Currently the memory management lives in Fortran, via a family of "reg_storage" types that call regular allocate for CPU or Fortran wrapped cudaMalloc underneath. gtensor has an experimental gpuMalloc wrapper that calls hipMalloc or sycl::malloc under the hood, but we are interested in leveraging existing solutions and collaborating as much as possible. We are exploring how gtensor's lazy evaluation model could be implemented on top of RAJA or Kokkos, and /or inter-operate with using mdspan-compatible view types. And because we are working on a Fortran application, ease of interoperability is also a major factor.

[womeld]

If I understand what you're looking for correctly, essentially GPU allocations that are addressable from Fortran, then I think FLCL already provides this functionality. I will explain what I mean, but by all means let me know if I've misunderstood your requirements.
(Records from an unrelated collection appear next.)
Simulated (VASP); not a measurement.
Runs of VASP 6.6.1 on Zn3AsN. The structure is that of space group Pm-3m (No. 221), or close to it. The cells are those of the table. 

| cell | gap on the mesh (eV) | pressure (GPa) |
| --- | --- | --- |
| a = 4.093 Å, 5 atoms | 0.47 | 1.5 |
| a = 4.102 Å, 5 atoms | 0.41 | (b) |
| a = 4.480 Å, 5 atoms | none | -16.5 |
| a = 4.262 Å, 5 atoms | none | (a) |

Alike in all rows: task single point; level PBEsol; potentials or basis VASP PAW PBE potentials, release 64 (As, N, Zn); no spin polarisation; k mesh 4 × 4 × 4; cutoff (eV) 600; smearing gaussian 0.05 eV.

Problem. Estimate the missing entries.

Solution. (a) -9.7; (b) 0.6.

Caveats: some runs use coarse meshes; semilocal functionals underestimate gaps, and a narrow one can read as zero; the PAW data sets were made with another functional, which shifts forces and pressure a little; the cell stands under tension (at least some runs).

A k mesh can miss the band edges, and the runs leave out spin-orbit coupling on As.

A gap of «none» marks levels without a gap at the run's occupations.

If we look at the 'allocate_view' collection of methods, on a system with both GPUs and some sort of coherent memory architecture between the CPUs and GPUs (e.g. NVIDIA's UVM on say a Power9 type system), then when you call a FLCL allocate_view from Fortran, behind the scenes, a Fortran compatible memory layout Kokkos View will be allocated on the default execution space. This View's backing allocation address (and a handle for reference counting) will be passed back to Fortran, and a Fortran array will be shaped around the memory allocation (which is then usable like any other Fortran array). But while I make an NVIDIA example, there is no reason it would not work with a similar setup with AMD hardware (if they have something like UVM, which I am not aware of if it is the case) and the Kokkos ROCm backend. (I assume an Intel/SYCL backend is coming for Kokkos based on DOE HPC system announcements and purchases, but I do not see it in the develop branch.)

But for any system with GPUs, regardless of whether there is a coherent/automatic memory transfer as outlined above, there are also the 'allocate_dualview' methods. (I am currently finishing up the implementation and unit tests as my current work item, see #40 for progress.) For dualviews, it is largely as above but allocations are made in both the memory space for the default CPU execution space, and the default GPU execution space. Then (in C++) requests are made to the dualview to mark a memory space as dirty, and sync to a memory space. So then you can control the transfer of memory from one backing store to the other manually.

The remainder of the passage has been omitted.